At last – a complete new edition of the poetry of Robert Louis Stevenson.
During his lifetime Stevenson published A Child's Garden of Verses (1885), Penny Whistles, Underwoods (1887) and Ballads (1890). There were also various private press adventures in poetry with his stepson Lloyd Osbourne, and the posthumous Songs of Travel (1895), and New Poems (1918). This new edition contains these collections and also some of Stevenson's printed and manuscript poems that have never been published in any collection. The edition also identifies and restores various poems assembled by Stevenson in his Notebooks, many of which were mutilated by members of The Boston Bibliophile Society.

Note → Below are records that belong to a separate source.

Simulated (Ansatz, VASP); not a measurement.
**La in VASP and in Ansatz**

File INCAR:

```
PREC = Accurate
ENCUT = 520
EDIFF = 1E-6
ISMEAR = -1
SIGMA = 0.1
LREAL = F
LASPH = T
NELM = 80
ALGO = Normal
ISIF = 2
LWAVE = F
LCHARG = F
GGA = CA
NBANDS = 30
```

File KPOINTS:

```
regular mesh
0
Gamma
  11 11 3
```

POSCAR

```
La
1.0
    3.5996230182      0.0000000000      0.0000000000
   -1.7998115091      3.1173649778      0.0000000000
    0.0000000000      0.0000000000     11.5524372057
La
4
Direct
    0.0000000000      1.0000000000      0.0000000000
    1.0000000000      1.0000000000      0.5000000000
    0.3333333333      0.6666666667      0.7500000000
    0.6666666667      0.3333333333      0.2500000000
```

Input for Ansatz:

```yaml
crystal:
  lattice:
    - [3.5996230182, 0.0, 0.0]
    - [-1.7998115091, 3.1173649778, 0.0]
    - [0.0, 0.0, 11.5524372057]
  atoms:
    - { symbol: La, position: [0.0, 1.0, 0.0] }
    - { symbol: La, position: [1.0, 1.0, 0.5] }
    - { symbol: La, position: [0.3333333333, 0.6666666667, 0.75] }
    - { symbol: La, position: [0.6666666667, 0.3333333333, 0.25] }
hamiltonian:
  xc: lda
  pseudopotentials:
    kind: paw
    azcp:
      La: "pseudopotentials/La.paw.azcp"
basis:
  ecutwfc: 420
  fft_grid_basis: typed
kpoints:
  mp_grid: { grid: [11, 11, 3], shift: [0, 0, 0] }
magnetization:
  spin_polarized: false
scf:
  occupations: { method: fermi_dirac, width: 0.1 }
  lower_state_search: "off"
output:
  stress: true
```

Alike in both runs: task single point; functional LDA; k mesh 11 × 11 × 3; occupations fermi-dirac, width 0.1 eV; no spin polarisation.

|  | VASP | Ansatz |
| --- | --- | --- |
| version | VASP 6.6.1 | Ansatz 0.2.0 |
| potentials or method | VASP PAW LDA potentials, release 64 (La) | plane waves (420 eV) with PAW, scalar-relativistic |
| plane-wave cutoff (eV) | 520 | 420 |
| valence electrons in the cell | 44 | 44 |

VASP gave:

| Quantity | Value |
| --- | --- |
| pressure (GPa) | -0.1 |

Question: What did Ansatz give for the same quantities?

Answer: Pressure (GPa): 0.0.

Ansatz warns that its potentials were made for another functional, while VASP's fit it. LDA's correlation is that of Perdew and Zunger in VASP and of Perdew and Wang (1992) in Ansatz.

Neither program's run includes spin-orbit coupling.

The editor, Roger Lewis, has carefully studied Stevenson's manuscripts and letters, identifying many variants in individual poems and in orders of his collections, as well as in the editorial procedures of a succession of RLS's literary associates who claimed to be fulfilling his intentions or acting on his authority.
The ordering of this edition will follow Stevenson's own final arrangement over unauthorised editorial rearrangments or strict considerations of chronology. Complete and accurate dates of composition and publication of individual poems and of collections are given wherever possible.
Appendices include bibliographical description and location for manuscript and printed sources of all poems in the edition; 'poems in process' – how Stevenson sketched and revised during composition; notebooks – bibliographical history and significance; chronology and ordonnance of poetic units. There are also explanatory and textual notes. Scots poems are glossed and annotated using The Concise Scots Dictionary and web resources of the SNDA.
Robert Louis Balfour Stevenson was a Scottish novelist, poet, and travel writer, and a leading representative of English literature. He was greatly admired by many authors, including Jorge Luis Borges, Ernest Hemingway, Rudyard Kipling and Vladimir Nabokov.
Most modernist writers dismissed him, however, because he was popular and did not write within their narrow definition of literature. It is only recently that critics have begun to look beyond Stevenson's popularity and allow him a place in the Western canon.